/arsenal

Collection of various python utilities, recipes, and "gutted" components of other projects.

Primary LanguagePython

The arsenal is an assortment of python utilities for math, natural language processing / information extraction, systems programming, scripting/hacks, software development.

This project is a bit large and slightly messy. Part of this is because I dislike installing software on all of the machine I used (yes, even with tools as awesome as pip, easy_install, and virtualenv). One of my favorite passtimes is finding the "utils.py" of open-source projects and borrowing ideas. If you find any code missing proper attribution please let me know!

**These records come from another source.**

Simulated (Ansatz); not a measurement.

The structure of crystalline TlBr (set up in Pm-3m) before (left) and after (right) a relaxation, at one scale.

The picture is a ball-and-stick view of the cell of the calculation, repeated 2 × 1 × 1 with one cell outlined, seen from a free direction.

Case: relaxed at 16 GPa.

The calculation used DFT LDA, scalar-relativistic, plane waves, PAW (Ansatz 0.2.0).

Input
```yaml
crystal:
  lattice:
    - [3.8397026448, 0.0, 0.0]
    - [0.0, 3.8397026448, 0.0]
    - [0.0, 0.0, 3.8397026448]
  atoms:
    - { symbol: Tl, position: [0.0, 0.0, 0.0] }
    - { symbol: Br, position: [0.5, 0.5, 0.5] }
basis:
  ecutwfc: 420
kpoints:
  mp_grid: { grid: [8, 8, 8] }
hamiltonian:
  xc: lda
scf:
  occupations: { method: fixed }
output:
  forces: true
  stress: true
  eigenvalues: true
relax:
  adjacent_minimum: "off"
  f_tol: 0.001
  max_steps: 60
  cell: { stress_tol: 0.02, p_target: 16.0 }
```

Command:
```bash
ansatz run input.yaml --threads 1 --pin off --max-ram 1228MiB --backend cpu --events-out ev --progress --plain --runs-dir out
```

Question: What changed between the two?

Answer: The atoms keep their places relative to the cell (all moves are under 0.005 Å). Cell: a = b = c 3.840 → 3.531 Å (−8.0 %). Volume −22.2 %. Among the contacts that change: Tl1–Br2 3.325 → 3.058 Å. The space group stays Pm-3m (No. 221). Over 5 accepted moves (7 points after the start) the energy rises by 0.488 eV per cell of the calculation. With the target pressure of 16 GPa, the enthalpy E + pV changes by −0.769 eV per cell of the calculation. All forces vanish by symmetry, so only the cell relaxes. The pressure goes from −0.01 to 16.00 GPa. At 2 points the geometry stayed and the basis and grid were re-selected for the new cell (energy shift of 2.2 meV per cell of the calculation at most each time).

There are a lot of files here. I'd like to highlight a few of my most useful / favorite things:

Highlights

  • misc.py

    A "dumping ground" for odd and ends. I normally drop things in here and later move them elsewhere if the turn out to be useful.

  • automain.py

    Automatically constructs a "main function" for any module which calls the automain function.

  • robust.py

    utilities such as timelimit and retry to help "robustify" your code.

  • iterextras.py

    the most useful things here are iterview and sliding_window

  • fsutils.py

    utilities for working with the file system like atomic file writes and recursively listing directories (like UNIX find)

  • nlp/

    Contains many text-processing utilities useful in natural language processing. This directory has gotten big enough to almost become its own project. I've got some pretty good regular expression for scraping dates.

  • debug/

    I'm a big fan of debug.utils.ip and debug.ultraTB2.enable!

    • breakin.py ripped out bzr's infamous breakin feature. enabling this allows the user to send a SIGQUIT or SIGBREAK signal to a running process and get an interactive shell or pdb session AND even resume the process!

    • ultraTB2.py I ripped out ultraTB from IPython (to remove the dependence) and make some of the functionality easier to use.

      It's as simple as:

      >>> from debug import ultraTB2; ultraTB2.enable()
  • cache/

    contains the memoize decorator and even a persistence shelve-based variant.